Avoiding a Repeat of Past Wrong Choices

Rather than addressing who is going to take up the reins of government at the next turn, the priority should have been to address the issue of correct political ideology vacuum

After the recent by-election in Belle Rose-Quatre Bornes, certain observers have been asking the question as to which new political alliance is likely to come to power next. They are possibly right. New political alliances have usually been contrived in the past before general elections.

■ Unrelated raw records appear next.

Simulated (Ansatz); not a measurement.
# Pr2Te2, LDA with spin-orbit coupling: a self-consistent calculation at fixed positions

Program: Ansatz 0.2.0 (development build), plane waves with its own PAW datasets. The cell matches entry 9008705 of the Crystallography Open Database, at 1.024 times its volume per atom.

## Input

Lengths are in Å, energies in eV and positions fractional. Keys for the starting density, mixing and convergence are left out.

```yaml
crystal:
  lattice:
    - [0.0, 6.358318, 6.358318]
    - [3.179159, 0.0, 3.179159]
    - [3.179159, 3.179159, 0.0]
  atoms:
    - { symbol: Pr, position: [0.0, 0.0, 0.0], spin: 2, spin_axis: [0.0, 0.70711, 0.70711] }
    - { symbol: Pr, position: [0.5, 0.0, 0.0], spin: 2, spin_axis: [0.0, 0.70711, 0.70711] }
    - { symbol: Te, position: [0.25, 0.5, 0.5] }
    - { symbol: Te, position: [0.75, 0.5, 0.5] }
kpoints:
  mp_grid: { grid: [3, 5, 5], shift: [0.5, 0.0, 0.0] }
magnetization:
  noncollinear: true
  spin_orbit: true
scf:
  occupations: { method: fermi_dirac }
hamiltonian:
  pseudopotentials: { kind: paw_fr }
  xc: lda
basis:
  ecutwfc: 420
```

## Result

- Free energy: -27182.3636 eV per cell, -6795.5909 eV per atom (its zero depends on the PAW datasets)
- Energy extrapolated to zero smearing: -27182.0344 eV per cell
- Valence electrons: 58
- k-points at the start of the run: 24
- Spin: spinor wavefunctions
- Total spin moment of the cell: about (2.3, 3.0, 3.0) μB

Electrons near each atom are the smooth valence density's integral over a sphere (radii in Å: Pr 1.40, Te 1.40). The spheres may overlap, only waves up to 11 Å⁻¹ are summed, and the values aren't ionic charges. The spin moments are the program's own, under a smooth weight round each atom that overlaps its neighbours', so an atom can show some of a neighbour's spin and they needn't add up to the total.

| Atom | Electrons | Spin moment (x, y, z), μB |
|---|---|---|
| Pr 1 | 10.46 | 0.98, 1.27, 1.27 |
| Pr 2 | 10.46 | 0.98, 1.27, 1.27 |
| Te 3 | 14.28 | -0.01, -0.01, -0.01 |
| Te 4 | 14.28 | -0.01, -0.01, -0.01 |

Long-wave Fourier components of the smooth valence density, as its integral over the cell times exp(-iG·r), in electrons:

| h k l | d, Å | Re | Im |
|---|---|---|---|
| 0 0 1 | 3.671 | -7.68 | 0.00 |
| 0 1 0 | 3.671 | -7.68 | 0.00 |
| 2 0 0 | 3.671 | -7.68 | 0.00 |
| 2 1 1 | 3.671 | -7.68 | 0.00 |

Political parties joining in such coalitions have bet on their chances of winning under each new proposed configuration, not essentially on what to deliver in terms of social progress or advancement of the nation. The pattern has been that, once in power, politicians have proceeded to gratify supporters by appointing them and their close associates to high positions in public offices. Such appointees have not always delivered the best in favour of the country, due to varying levels of competence or for lack of commitment. In other respects, decisions, laws and regulations have been changed to lift up the business interests of corporate supporters, even if that hurt the public interest.

This system has hardly helped to clean up the Augean stables in public institutions where they existed from before. In some cases, they have become worse and put in jeopardy the future of the public interest they are supposed to defend. Resulting maladministration of public affairs has led to continuing failures and sometimes even deterioration of the state of affairs in some public domains, depending on vested interests using public offices for private gain.

Some examples

Consider the unfurling recently of numerous cases of drug trafficking before the Commission of Inquiry set up for the purpose. Clearly, this is a thriving business, churning up huge amounts possibly in the billions of rupees per annum. It appears to be running like a parallel economy, supported by complicities at different levels from within the public service. Some have thus found a new avenue for earning a dangerous livelihood for quick and substantial gains but also partly because other avenues were getting foreclosed.

Those involved in this illegal trade have left no official stone unturned to increase the scope of their market, be it at customs point, the port or the open seas and skies, which is what the revelations made before the Commission establish clearly. Successive governments haven’t turned this tide back, which hurts the nation at the core by aggravating drug dependency, crime and ill-health. The point is that personal self-enrichment has taken the upper hand, damn official responsibilities one may have to stop the scourge!

Consider another example from the financial sector. People desperate to get more decent returns on their savings than what the market was giving went as far as to entrust them to all sorts of shady agents without established good credentials on the market, Ponzis like Sunkai, Whitedot, etc. If counterpart assets can’t be traced, that will be a dead loss to ordinary and less ordinary people entrusting their money to untrustworthy custodians.

We’ve also seen how those who had subscribed to the so-called Super Cash Back Gold policies of the ex-BAI were confronted with a huge funding gap in the Scheme when it came to returning them the monies they had subscribed. A crisis of public confidence in the financial sector was averted only through public injection of funds to partly repay policy holders and giving them promise of later reimbursement in the form of government securities. It very much looked like a case of public maladministration for not bringing to account beforehand those who had diverted away the funds, a case of bolting the doors of the stable when the horse was already out.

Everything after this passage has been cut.